See my blog post on [Integrating Kafka and Spark Streaming](http://www.michael-noll.com/blog/2014/10/01/kafka-spark-streaming-integration-example-tutorial/) for further details.
* Unit testing
* [AvroDecoderBoltSpec](src/test/scala/com/miguno/kafkastorm/storm/bolts/AvroDecoderBoltSpec.scala)
* [AvroSchemeSpec](src/test/scala/com/miguno/kafkastorm/storm/serialization/AvroSchemeSpec.scala)
* And more under [src/test/scala](src/test/scala/com/miguno/kafkastorm/).
* Integration testing
* [KafkaSpec](src/test/scala/com/miguno/kafkastorm/integration/KafkaSpec.scala):
Tests for Kafka, which launch and run against in-memory instances of Kafka and ZooKeeper.
See [EmbeddedKafkaZooKeeperCluster](src/test/scala/com/miguno/kafkastorm/testing/EmbeddedKafkaZooKeeperCluster.scala)
and its constituents [KafkaEmbedded](src/main/scala/com/miguno/kafkastorm/kafka/KafkaEmbedded.scala) and
[ZooKeeperEmbedded](src/main/scala/com/miguno/kafkastorm/zookeeper/ZooKeeperEmbedded.scala).
* [StormSpec](src/test/scala/com/miguno/kafkastorm/integration/StormSpec.scala):
Tests for Storm, which launch and run against in-memory instances of Storm and ZooKeeper.
* [KafkaStormSpec](src/test/scala/com/miguno/kafkastorm/integration/KafkaStormSpec.scala):
Tests for integrating Storm and Kafka, which launch and run against in-memory instances of Kafka, Storm, and
ZooKeeper.
* [KafkaSparkStreamingSpec](src/test/scala/com/miguno/kafkastorm/spark/KafkaSparkStreamingSpec.scala):
Tests for integrating Spark Streaming and Kafka, which launch and run against in-memory instances of Kafka,
Spark Streaming, and ZooKeeper.

# Implementation details

* We use [Twitter Bijection](https://github.com/twitter/bijection) for Avro encoding and decoding.
* We use [Twitter Chill](https://github.com/twitter/chill/) (which in turn uses Bijection) to implement a
[custom Kryo serializer for Storm](src/main/scala/com/miguno/kafkastorm/storm/serialization/TweetAvroKryoDecorator.scala)
that handles our Avro-derived Java class `Tweet` from [twitter.avsc](src/main/avro/twitter.avsc).
* Unit and integration tests are implemented with [ScalaTest](http://scalatest.org/).
* We use [ZooKeeper 3.4.5](https://zookeeper.apache.org/).
* We use the [official Kafka spout](https://github.com/apache/storm/tree/master/external/storm-kafka) of the
Storm project, which is compatible with Kafka 0.8.

# Development

## Git setup: git-flow

This project follows the [git-flow](https://github.com/nvie/gitflow) approach. This means, for instance, that:

* The branch `develop` is used for integration of the "next release".
* The branch `master` is used for bringing forth production releases.

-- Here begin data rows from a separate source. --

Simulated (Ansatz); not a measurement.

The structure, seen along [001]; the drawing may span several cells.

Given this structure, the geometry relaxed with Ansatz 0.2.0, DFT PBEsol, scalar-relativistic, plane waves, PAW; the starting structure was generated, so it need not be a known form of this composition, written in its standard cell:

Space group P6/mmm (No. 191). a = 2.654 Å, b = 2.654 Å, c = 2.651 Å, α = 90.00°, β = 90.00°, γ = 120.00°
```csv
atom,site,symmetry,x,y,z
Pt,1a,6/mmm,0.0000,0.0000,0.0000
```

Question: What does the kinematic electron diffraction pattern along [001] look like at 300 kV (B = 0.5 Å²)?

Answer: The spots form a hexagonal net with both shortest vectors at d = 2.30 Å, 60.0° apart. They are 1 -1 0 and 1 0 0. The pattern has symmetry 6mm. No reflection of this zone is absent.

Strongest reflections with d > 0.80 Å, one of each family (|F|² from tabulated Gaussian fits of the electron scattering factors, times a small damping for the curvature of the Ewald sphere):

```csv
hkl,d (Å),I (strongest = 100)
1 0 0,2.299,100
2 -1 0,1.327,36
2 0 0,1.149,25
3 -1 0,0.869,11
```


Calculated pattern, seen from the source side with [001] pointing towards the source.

Follow the [git-flow installation instructions](https://github.com/nvie/gitflow/wiki/Installation) for your
development machine.

See [git-flow](https://github.com/nvie/gitflow) and the introduction article
[Why aren't you using git-flow?](http://jeffkreeftmeijer.com/2010/why-arent-you-using-git-flow/) for details.

## Build requirements

Your development machine requires:

* Oracle JDK or OpenJDK for Java 7 (Oracle JDK preferred).

This project also needs [Scala](http://www.scala-lang.org/) 2.10.4 and [sbt](http://www.scala-sbt.org/) 0.13.2, but
these will be automatically downloaded and made available (locally/sandboxed) to the project as part of the build setup.

## Building the code

$ ./sbt clean compile

If you want to only (re)generate Java classes from Avro schemas:

$ ./sbt avro:generate

Generated Java sources are stored under `target/scala-*/src_managed/main/compiled_avro/`.

## Running the tests

$ ./sbt clean test

Here are some examples that demonstrate how you can run only a certain subset of tests:

# Use `-l` to exclude tests by tag:
# Run all tests WITH THE EXCEPTION of those tagged as integration tests
$ ./sbt "test-only * -- -l com.miguno.kafkastorm.integration.IntegrationTest"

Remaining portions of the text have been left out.